CLIMATE RESILIENCE BEGINS AT STREET LEVEL

That predictive capability may prove most valuable in addressing one of the Gulf’s defining urban challenges: climate resilience.

As temperatures rise, it is now key to ensuring neighborhoods function as planned. A district might look good on paper, but if people cannot walk, meet, or spend time outdoors comfortably, it will not succeed in the long run.

Fatma Alkhayat, CEO and Co-Founder of ARKAT, says that climate resilience is ultimately experienced at the human scale.

“Climate resilience won’t be won at the scale of the masterplan,” she says. “It will be won in the everyday moments that shape how people experience a city.”
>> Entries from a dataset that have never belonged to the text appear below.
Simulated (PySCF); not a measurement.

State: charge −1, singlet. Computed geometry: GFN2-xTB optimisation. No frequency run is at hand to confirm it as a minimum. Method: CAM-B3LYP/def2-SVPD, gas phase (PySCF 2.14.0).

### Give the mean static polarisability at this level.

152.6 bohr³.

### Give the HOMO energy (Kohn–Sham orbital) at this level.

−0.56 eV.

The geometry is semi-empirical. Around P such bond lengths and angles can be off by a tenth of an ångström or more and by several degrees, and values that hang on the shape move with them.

People’s choices to walk to a café, spend time in a public square, or leave the car at home depend on small details like how streets are laid out, the amount of shade, landscaping, materials, and how public spaces are designed.

“This is where AI has the greatest potential,” Alkhayat says. “It allows us to simulate thermal comfort, wind movement, solar exposure, and shading with remarkable precision, helping us understand how a neighborhood will actually perform before it’s built.”

Those seemingly small design decisions create ripple effects across an entire city. Comfortable streets encourage walking. Increased pedestrian activity supports local businesses, strengthens public life, and reduces dependence on private vehicles. By modeling these relationships before construction begins, AI can make climate performance a design principle rather than an afterthought.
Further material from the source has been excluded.